Software-Defined Radio Technology Promises Converged Wireless Devices

Startup Kenet is working on military technology that, in civilian hands, could lead to wireless devices that can use hundreds or thousands of channels at very low power.


December 01, 2006
URL:http://www.drdobbs.com/mobile/software-defined-radio-technology-promis/196601242

New, low-power signal-processing technology being developed for the Navy may lead to multifunction wireless devices capable of communicating over a wide number of frequencies and protocols.

In August, Kenet, a Woburn, Mass.-based fabless semiconductor company spun out of MIT, received a $1.3 million dollar subcontract to develop an advanced 12-bit analog-to-digital signal converter, or ADC, as part of defense contractor BAE Systems' work on software-defined radio for the U.S. Office of Naval Research.

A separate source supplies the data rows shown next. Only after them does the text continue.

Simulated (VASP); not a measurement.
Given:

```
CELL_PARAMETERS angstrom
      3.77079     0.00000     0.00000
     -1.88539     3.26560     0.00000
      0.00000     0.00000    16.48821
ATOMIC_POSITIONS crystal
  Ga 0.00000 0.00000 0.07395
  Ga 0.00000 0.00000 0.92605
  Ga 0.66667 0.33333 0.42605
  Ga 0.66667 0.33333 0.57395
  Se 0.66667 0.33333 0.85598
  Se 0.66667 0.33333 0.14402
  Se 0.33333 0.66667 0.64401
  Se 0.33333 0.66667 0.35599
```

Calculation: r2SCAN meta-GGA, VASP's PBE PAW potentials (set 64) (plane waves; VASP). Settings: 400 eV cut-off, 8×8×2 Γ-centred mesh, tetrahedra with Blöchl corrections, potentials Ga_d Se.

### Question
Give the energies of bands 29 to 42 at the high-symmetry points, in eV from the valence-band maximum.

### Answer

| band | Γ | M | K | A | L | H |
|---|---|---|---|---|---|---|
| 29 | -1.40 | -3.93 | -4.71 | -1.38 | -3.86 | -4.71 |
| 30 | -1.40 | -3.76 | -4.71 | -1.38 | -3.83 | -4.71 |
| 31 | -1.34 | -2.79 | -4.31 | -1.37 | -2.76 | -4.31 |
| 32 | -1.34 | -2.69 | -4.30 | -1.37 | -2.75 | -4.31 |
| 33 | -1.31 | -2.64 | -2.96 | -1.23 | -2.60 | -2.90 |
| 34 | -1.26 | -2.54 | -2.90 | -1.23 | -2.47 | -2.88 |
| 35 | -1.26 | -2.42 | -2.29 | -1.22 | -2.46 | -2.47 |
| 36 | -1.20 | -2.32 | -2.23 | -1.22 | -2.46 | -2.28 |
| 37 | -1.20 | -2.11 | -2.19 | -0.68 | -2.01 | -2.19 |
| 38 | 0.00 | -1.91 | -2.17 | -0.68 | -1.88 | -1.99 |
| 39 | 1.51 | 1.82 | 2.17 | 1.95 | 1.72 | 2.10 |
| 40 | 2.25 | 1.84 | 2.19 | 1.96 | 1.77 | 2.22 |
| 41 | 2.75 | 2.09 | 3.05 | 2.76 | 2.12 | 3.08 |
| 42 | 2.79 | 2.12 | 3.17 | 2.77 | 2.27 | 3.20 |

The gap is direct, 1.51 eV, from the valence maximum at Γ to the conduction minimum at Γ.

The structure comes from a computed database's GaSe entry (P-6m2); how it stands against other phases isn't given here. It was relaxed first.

A software-defined radio can send and receive any radio frequency protocol. Unlike, say, an AM radio, its hardware does not limit the kind of signals it can understand. The U.S. military is currently developing the technology to make its battlefield communications more flexible and interoperable.

Mike Ziehl, VP of marketing at Kenet, says that the ADC his company is developing will require 300 milliwatts, significantly less than a recently introduced competing chip that draws 2.3 watts. "It literally enables this whole idea of software-defined radio by enlarging the bandwidth, increasing the resolution, reducing the power -- really making it something that's realizable rather than something that, up until now, was just a military, homeland security-type product, because it's pretty power hungry," he says.

Kenet was founded in 2002, based on the license of seven patents. The company has filed 15 patents since then, with more planned.

The software-defined radio, or SDR, that BAE is developing "will have hundreds if not thousands of radio channels, each one of which needs an ADC," says Ziehl. "Think of 2 watts of savings times 500 channels. It adds up to a lot of power."

Matt Ettus, who runs Ettus Research, a digital signal processor, software radio, and wireless system design consulting firm, says the technology is impressive but not unprecedented. He points to the as-yet-unavailable AD9230 from Analog Devices as a comparable component.

ADCs are a critical component for any digital device because, as Ziehl puts it, "we live in an analog world." Digital music files, for instance, don't mean much until translated into sound with the help of an ADC. Thus, Kenet's technology will have applications in a variety of professional and consumer electronics.

"The impact on the radio area is pretty impressive," says Ziehl. As an example, he says that combining an XM radio with an Apple iPod nano would reduce battery life dramatically. "I've love to have XM radio in my nano, but I don't want it if I could only listen to it for an hour," he says. "But our technology would enable that kind of converged device with no decrease in battery life."

It may be a few years before the technology makes it to the consumer market, says Ziehl, "but it's coming."

On that point at least, Ettus concurs. "The impacts of SDR will trickle down to consumer products over the next five years," he says.